A proliferation of communications networks, protocols, and access technologies has created a need for a wide array of communications systems and platforms designed to meet the increased demand. As more complex systems evolve more and more interconnection between nodes exists within a worldwide communications infrastructure.
The issue of node reliability therefore becomes one of the more important aspects to be considered. Node reliability is often specified in terms of a system mean time between failure (MTBF)1 or a system availability.
When doing system MTBF analysis, the backplane of a communication node is often overlooked. Yet, the backplane it is one of the most important pieces in the system. In this paper, we will use MTBF analysis to investigate the reliability of a communications node with regard specifically to the bus topology. In particular we examine both a multi-drop parallel bus (PB) and a point-to-point star bus (SB) topology.

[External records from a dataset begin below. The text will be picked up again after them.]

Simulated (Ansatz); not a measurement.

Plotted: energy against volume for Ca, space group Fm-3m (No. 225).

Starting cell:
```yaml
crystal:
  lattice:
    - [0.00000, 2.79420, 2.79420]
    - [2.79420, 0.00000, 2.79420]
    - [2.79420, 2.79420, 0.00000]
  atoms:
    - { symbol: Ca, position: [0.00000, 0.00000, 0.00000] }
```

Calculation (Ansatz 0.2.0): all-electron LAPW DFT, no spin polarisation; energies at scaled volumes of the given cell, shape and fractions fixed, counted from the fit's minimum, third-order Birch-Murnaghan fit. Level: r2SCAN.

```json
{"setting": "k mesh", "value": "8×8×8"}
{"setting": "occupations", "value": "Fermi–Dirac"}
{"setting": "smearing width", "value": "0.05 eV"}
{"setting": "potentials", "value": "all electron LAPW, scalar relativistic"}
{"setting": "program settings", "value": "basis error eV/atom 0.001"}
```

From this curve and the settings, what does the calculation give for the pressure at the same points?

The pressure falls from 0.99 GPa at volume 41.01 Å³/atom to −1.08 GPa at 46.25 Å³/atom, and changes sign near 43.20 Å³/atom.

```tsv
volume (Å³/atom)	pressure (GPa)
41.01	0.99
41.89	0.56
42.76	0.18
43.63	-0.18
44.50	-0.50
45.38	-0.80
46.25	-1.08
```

A communication node consists of modules connected together (Figure 1 below) . For example, a typical system consists of a chassis and backplane which allows various network interface modules (NM) and channel interface modules (CM) to be plugged into it through a series of connectors as shown below. The channel cards accept payload from the user side such as packet data, voice, audio or video signals. The network interface module (NM) aggregates and formats the channel payload from the channel cards for presentation to the network. The transport of the payload between channel cards and the network module is performed by the physical backplane and associated drivers.
In general, modules can be categorized as either common system modules (CSM) or sub-system modules (SSM). A CSM is a module that provides system resources (i.e. power, timing etc.) that are common or shared by all the other modules in the system. If a CSM fails the entire system fails. Examples of CSMs are NMs and power supply modules.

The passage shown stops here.